Dixons Retail has seen its like-for-like sales go up by 6 percent to £3.43 billion for the six months to end-October.
The sales measure, which outstrips new store openings, came in at £3.2 billion at the same point in the company’s financial calendar last year. Dixons also said its underlying pre-tax profit stood at £30.2 million, up from £14 million in the previous year.
The electronics retail chain said its UK & Ireland operations had delivered a strong performance, while Northern Europe continued to perform well. It also completed the sale of Electroworld operations in Turkey, Unieuro in Italy and that of PIXmania was expected by the end of this month.

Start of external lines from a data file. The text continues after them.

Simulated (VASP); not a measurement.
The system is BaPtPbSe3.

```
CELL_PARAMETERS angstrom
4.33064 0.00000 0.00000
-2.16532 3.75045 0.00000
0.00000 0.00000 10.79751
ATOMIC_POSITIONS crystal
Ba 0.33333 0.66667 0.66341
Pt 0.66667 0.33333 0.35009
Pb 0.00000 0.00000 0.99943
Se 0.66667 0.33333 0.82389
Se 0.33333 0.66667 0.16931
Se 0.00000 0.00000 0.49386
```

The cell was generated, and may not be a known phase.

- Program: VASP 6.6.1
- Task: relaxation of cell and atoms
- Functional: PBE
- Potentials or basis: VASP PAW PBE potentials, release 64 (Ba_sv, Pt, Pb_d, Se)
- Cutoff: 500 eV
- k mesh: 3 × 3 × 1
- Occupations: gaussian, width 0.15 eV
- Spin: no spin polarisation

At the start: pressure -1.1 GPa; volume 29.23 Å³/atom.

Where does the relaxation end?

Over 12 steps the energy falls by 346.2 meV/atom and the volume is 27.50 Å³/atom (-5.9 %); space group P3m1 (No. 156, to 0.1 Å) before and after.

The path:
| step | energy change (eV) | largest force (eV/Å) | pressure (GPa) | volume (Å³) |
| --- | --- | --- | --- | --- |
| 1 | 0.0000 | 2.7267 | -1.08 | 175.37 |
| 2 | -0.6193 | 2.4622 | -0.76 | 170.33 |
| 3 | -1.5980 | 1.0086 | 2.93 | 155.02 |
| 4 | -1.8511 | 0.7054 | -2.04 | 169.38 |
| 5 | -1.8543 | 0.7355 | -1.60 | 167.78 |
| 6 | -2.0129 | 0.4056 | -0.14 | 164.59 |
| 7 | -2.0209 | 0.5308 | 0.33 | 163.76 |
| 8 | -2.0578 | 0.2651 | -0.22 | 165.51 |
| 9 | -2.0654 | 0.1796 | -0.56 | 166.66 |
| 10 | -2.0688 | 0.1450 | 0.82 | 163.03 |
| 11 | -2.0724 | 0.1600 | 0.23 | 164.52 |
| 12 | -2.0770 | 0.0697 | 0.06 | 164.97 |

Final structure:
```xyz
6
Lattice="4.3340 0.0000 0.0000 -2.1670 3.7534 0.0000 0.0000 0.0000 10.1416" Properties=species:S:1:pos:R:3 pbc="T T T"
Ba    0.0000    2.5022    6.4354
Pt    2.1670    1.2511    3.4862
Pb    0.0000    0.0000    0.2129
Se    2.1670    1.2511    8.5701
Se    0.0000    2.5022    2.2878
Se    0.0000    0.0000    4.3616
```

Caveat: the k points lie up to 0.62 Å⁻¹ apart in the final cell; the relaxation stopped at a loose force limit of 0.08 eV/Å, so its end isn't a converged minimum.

Dixons added that it was on track to reduce costs by the targeted £45 million figure in the current financial year. Additionally, Return on Capital Employed (ROCE) in the 12 months to October-end improved to 15.6 percent, up from the 11.6 percent reported at April-end.
Sebastian James, CEO of Dixons Retail, said: "I am pleased to report that as a group we are reporting an underlying profit for the first time in six years. We remain cautious about the outlook for consumers in our markets; very strong trading this time last year, together with the fact that we have now annualised Comet's exit, makes the second half more challenging.
"Nevertheless, we have had a great first half and our stores have never looked better - or had better offers for customers," he added.